In a certain series RLC circuit being driven at a frequency of $\mathbf{60}\mathbf{.}\mathbf{0}\mathit{H}\mathit{z}$, the maximum voltage across the inductor is$\mathbf{2}\mathbf{.}\mathbf{00}$times the maximum voltage across the resistor and$\mathbf{2}\mathbf{.}\mathbf{00}$times the maximum voltage across the capacitor. (a) By what angle does the current lag the generator emf? (b) If the maximum generator emf is$\mathbf{30}\mathbf{.}\mathbf{0}\mathit{V}$, what should be the resistance of the circuit to obtain a maximum current of$\mathbf{300}\mathit{m}\mathit{A}$?

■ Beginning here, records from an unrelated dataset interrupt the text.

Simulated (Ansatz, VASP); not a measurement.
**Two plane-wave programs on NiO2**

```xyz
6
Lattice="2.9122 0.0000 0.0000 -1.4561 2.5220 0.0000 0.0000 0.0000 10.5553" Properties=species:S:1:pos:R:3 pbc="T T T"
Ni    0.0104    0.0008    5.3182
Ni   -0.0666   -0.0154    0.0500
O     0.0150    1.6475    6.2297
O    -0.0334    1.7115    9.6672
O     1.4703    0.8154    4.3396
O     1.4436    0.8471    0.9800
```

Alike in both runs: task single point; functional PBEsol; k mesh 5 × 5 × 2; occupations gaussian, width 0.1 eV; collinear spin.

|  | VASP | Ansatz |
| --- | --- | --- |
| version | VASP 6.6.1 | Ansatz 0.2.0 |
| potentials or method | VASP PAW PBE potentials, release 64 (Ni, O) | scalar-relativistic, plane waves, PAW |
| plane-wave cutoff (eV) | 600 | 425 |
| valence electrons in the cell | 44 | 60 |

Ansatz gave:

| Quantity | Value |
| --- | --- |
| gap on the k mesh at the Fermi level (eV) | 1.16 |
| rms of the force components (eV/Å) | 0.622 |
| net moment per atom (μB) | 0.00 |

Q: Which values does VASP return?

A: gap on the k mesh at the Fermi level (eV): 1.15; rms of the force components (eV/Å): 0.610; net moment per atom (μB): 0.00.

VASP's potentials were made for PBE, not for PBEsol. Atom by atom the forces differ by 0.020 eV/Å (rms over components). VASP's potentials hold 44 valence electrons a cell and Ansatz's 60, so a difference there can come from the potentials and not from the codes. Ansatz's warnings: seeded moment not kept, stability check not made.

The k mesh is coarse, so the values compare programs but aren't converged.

The frequency is, $f=60.0 \text{Hz}$.

The maximum current is, $I=300 \text{mA}=0.3 \text{A}$

The maximum emf is, ${\epsilon }_m=30.0 \text{V}$

$V_L=2\times V_R$

$V_L=2\times V_C$

The voltage across the inductor in terms of the voltage across the capacitor and resistor. Using the formula for phase constant, find the angle by which the current lags the generator emf. Find the resistance of the circuit by using Ohm’s law.

Formulae are as follows:

$\mathit{t}\mathit{a}\mathit{n}\mathbf{}\mathit{\varphi }\mathbf{=}\left(\frac{V_L-V_C}{V_R}\right)$

$\mathit{V}\mathbf{=}\mathit{I}\mathit{R}$

Where,

Vis the potential difference.

Iis the current.

Ris the resistance.

The phase constant is given as,

$\tan \varphi =\left(\frac{V_L-V_C}{V_R}\right)$

But,$$\begin{gathered} V_L=2\times V_R \\ {V}_R=\frac{V_L}{2} \end{gathered}$$

Also,$$\begin{gathered} V_L=2\times V_C \\ {V}_C=\frac{V_L}{2} \end{gathered}$$

Therefore,

$\begin{array}{rcl}\tan \varphi & =& \left(\frac{V_L-\left(\frac{V_L}{2}\right)}{\left(\frac{V_L}{2}\right)}\right)\\ \tan \varphi & =& \left(\frac{\frac{V_L}{2}}{\frac{V_L}{2}}\right)\\ \tan \varphi & =& 1.00\\ & & \end{array}$

$$\begin{gathered} \varphi ={\tan }^{-1}\left(1.00\right) \\ \varphi =45.0^0 \end{gathered}$$

Hence, the angle by which the current lags the generator emf is $45°$

By Ohm’s law,

$V=IR$

But,

$V={\epsilon }_m\cos \varphi$

Thus,

${\epsilon }_m\cos \varphi =IR$

Rearranging the terms,

$R=\frac{{\epsilon }_m\cos \varphi }{I}$

Substitute all the value in the above equation,

$\begin{array}{rcl}R& =& \frac{30.0V\times \cos 45°}{0.3A}\\ & =& 70.7\Omega \end{array}$

Hence, the resistance of the circuit when generator emf is $30.0V$and current is 300mA is$70.7\Omega$

By using the given relation between voltages across the capacitor, resistor, and inductor, and the formula for phase constant, found the angle between the voltage and current. Using Ohm’s law, found the required resistance.